[CHAPTER XI]
Tournus is an attractive old town, lying asleep on a hill beside the Saône. Through it ran, north and south, the old Roman road of Agrippa. Its chief monument, the church of the ancient abbey of St. Philibert, whether viewed from within or from without, is one of the most striking examples I know, of the barbaric majesty of early Burgundian art. The grim façade, with its two-storied narthex of three bays—the oldest Clunisian porch—and its machicolations and towers, recalls the fortified churches of Provence and Languedoc, built when the southern land still shook with fear at the thought of the northern "crusaders," or the sea-pirates of the south. Nor does the sight of the interior do other than confirm that impression.
Passing through the lower storey of the gloomy portal, that might well have served to imprison the bodies of men—just as, symbolically, it was a shadowy ante-chamber, a purgatory of souls not yet fitted for the full light of Paradise—we emerged into a church whose rugged strength had in it something awful and menacing, suggestive of a period even more barbaric than that eleventh century in which the nave and narthex were built.
This impression may possibly have a historical as well as an imaginative basis, owing to the fact that the church has been twice destroyed—first by the Huns, and later by fire—both disasters occurring so soon after construction, that the original design may have been adhered to closely.[130]
Several points of detail catch the eye immediately, especially one most unusual feature—that the axes of the barrelling are at right angles to the longitudinal axes of the church. One notices also the great height of the aisles, and the transfer of capitals from their usual position on the columns of the nave, to the vaulting shafts. The aisle columns are engaged in the wall. The apse has a fine ambulatory, and five square radiating chapels. This part of the church dates from the latter part of the eleventh century, and contrary to the evidence of the square chapels, which are somewhat Cistercian, was built under Clunisian influence. Roman example also is apparent. Over the transept is a fine central tower of the twelfth century, beneath which is a dome with Burgundian fluted pilasters. The general barbarity of the romanesque is lightened in the apse by carved shafts, of great delicacy and beauty, which have been selected by Viollet-le-Duc for illustrating the section on colonnettes in his "Dictionnaire Raisonné."
The lower part of the narthex, or rather its extraordinarily massive pillars, are generally attributed to the tenth century; the towers, both of which have some good carving, to the eleventh; and the upper part of the south-west tower to the twelfth. The upper chamber of the narthex, loopholed in several places, was probably intended for the defence of the abbey,[131] further security being afforded by the enceinte and gate, of which the round tower opposite formed part. A door opened from the upper narthex to the interior of the church, so that defenders might attend the office.

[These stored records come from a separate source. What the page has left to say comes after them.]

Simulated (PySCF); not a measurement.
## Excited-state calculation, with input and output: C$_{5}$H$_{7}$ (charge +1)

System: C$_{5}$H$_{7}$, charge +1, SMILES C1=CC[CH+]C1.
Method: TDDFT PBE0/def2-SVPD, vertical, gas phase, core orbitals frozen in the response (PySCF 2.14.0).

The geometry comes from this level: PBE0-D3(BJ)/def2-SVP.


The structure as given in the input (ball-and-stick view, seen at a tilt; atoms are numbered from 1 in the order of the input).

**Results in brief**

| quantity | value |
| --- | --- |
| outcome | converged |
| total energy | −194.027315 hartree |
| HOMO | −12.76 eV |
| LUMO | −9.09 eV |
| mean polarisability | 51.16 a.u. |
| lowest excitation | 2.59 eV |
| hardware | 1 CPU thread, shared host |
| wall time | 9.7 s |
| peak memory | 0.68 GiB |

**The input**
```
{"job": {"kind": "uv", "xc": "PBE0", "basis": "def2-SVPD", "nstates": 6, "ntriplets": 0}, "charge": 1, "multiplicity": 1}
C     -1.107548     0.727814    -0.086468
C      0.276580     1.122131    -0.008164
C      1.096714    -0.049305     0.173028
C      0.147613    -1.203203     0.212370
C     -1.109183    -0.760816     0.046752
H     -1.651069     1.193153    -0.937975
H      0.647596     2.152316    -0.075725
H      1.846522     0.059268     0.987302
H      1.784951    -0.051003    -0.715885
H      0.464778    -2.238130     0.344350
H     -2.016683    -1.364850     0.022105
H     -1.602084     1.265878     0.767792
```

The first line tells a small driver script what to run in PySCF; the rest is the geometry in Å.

The crypt, which occupies the whole of the space beneath the choir, has many pillars, so cunningly disposed that they give to this part of the church an appearance of much greater size than is really the case. It contains several relics of the past, notably a wooden vierge of the twelfth century, the sarcophagus of St. Valérien, and a twelfth century fresco, the earliest of its kind in the department. The central chapel in the crypt is the best part of the building, architecturally; though the beautiful columns and capitals of the eleventh century, including two Roman ones, do not harmonize well with the primitive roof.